Pickens: Because they think it's a fixed deal. What's happened is that at some place back in the past the management stole the company—with no financial risk. They have no stock, but they own the company. And of course their old pitch was, "If you don't like the way I'm running it, sell your stock." Well, it isn't their company to say that. That's like having an estate and you don't like the way the gardener cuts the lawn—you don't sell the estate, you get rid of the gardener. And for anybody to say that to a stockholder just epitomizes the arrogance of the whole system.
Reason: How much stock do you think CEOs should own?
Pickens: You can't go by the number of shares. They have tried to come back to me on that and they say, "You don't think that we should own a big percentage of General Motors or something do you?" No, I don't think that. It would be nice if you did, but you're not in a position to do that. I think they should have 75 percent of their net worth tied to the companies they run.
Reason: Is that realistic in terms of their wanting to diversify their own portfolio? How would you get people to do that?
Pickens: I don't see why they'd hesitate to do it. If you're going to run one of these companies, my God, I'd think that had better be an easy call. How could you ask somebody to buy stock in the company, for one thing? See, I own 90 percent of my net worth in Mesa. If you really believe in what you're doing, that ought to be easy for you.
You take Roger Smith of General Motors. He has 35,000 shares of stock and he's been there 39 years. He gets compensated up to $5 million a year at times, and his 35,000 shares of stock represents less than six months of one annual compensation. There's something wrong with the system when he's sitting there, you say diversified, I'd say he's really diversified.
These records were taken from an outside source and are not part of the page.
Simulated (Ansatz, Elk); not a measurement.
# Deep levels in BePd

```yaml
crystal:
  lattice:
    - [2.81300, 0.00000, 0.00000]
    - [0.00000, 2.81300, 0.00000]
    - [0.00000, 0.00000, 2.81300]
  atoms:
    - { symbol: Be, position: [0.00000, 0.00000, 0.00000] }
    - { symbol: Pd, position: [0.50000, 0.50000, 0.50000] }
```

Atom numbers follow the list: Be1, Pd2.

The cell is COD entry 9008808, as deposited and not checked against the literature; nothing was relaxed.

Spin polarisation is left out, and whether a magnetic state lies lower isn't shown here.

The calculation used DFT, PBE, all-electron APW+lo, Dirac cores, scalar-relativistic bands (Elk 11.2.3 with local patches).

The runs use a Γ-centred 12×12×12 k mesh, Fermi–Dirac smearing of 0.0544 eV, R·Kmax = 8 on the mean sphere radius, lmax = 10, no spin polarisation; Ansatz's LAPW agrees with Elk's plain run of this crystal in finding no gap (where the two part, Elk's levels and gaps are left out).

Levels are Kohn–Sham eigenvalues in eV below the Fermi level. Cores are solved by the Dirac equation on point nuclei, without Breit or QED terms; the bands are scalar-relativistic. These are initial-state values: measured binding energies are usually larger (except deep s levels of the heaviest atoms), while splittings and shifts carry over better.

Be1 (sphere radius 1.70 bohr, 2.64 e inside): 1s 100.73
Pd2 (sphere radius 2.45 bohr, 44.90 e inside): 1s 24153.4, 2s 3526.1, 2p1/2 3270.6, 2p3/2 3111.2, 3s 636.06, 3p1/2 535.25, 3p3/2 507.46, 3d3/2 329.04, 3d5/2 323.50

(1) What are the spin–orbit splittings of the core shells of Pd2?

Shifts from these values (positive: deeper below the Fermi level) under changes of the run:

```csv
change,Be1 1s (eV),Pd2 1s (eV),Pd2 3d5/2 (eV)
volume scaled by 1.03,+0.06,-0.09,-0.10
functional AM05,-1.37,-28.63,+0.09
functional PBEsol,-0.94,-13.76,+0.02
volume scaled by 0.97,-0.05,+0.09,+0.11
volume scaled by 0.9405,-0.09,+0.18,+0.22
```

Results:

Reason: In your book, you called the SEC "the one government agency that deserves praise." What do you think of their current war on insider trading, and why do you like that particular agency?
Pickens: Can you tell me where they've messed up? I don't agree with them all the time. They've had their deficiencies like other government agencies. But nonetheless, I think that they're cleaning up the insider trading. I think they were slow getting started. But government agencies are slow getting started. I think once they've gotten in they've acted the role of bulldog and have really clamped down and hung on and are doing a good job.
Reason: Do you think there is a risk that they'll go too far?
Pickens: Don't give me that Chicken Little argument. You don't like it because they didn't go, now they've gone, now you think well maybe they'll go too far. It may happen, but our system straightens itself out pretty well. It's like somebody telling me that they knew of one takeover that didn't work. Well there isn't any part of our system that's going to be perfect. But for every one that didn't work I can show you 100 that did work. So we're not going to shut down the banks because Jesse James robbed one of them. You just drive on and make the system better.
Reason: You're opposed to import tariffs and quotas. Why?
Pickens: If you go back and look at any industry in America that received protection in Washington, they come out of that period weaker than when they went in. You're either going to compete and sit on your own bottom, or you're going to have to step down and play in a different league. Now I do think you open up trade to other countries. I think that is important—that they should be as fair with us as far as access as we are to them. I think that's something the government can do.
Pickens: Just tell them that they have to give the same access and if they don't then we'll operate off of their rules. Maybe that's a form of protection, but I don't identify it that way. If they won't let our goods into their country, then why should we let their goods into our country?
I just don't think that you can go in and start handing out umbrellas in Washington and expect anything good to come out. Overall, you'll be a net loser. Of course, the consumer in America is going to raise hell when they see what some of this protection does to them. And they should.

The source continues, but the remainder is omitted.